I am new to the blogging world and am struggling with getting my thoughts together about what to do next. I am having trouble with getting the settings right. All the templates and colors and text sizes left my head spinning for a minute. Not a good thing for someone who is a bit scattered. I chose so many different backgrounds including one with eggs ! ya go figure ! and finally settled on this one. I wanted something minimilistic and easy to read. It might change in the coming days. I guess its important to just write and get it out rather than worry too much about presentation.
I have always written on and off since I was in my teenage years. But have not really moved past writing generic journal entries about my life. My journals were mostly observations about other people and myself. I wanted my writing to be completely confidential and stopped writing on paper when I started getting worried that someone might look at it. I have always been extremely conscious about showing anyone what I write, in case they found it to be uninteresting or weird. In part I think that comes from my anxiety of being judged. Recently, the need to write more creatively, and explore writing as a more focused exercise has become more important to me. I have also been interested in drawing and painting which I have also done on and off since my teenage years. For some reason I have become extremely self judgmental and self critical in this area. Where creativity is supposed to be a medium of expression and release, my need to create and not being able to has become a source of discomfort and pain for me. This sense of discomfort is what has led me to start this blog. I hope to gain a degree of inner freedom and self expression through my writing. I will also be starting an art class at the end of the month hopefully to further help this process.

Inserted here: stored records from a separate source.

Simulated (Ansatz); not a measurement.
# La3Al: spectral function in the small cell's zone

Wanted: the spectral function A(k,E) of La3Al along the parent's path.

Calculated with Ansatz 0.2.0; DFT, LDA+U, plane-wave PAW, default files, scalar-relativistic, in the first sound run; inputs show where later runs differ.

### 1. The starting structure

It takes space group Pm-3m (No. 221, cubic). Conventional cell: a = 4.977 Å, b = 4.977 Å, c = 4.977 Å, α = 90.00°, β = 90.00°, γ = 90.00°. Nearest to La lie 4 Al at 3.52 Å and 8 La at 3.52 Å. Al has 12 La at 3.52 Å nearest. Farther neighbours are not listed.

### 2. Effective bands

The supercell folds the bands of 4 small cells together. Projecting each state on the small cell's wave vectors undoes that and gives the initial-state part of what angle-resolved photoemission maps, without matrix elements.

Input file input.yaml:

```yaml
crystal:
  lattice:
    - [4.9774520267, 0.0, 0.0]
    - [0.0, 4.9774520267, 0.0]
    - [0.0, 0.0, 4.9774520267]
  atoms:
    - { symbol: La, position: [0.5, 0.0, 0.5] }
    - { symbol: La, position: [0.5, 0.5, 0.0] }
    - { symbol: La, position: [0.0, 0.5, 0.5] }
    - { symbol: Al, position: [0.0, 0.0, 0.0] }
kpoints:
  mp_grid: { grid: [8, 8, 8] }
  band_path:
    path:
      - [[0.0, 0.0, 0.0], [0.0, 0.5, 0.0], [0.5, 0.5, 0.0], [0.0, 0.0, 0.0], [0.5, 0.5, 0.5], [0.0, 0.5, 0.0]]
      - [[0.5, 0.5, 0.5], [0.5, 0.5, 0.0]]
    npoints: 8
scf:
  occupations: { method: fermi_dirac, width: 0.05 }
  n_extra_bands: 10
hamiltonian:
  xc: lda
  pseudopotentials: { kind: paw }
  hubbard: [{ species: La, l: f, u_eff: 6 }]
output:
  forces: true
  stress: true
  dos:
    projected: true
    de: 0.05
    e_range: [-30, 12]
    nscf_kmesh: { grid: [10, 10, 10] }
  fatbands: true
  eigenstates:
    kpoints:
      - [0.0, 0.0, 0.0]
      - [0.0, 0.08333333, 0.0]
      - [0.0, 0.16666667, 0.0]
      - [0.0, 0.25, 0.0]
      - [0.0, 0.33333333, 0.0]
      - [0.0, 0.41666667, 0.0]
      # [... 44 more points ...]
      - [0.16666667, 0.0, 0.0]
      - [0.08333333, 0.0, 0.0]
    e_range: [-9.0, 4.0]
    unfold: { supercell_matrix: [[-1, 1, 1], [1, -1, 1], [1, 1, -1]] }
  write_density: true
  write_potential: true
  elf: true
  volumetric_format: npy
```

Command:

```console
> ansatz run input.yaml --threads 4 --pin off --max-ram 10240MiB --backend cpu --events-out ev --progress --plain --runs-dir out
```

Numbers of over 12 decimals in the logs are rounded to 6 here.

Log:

I guess this blog is going to be about my journey to realize my inner creativity and bring it to surface in which ever way it wants to. I will be posting about the things that I will be doing in order to open my mind in new ways while dealing with my inner anxiety about life in general. I have a nagging feeling that if I can get a hold of my chronic inner anxiety, my mind will free up for more productive and creative activities. So for starters I am reading this book called "The Mindful Way through Anxiety" hoping that I can take a serious shot at resolving this once and for all. I have also decided to attend a writing class this evening just out of curiosity. I think writing with other people can be a very opening experience.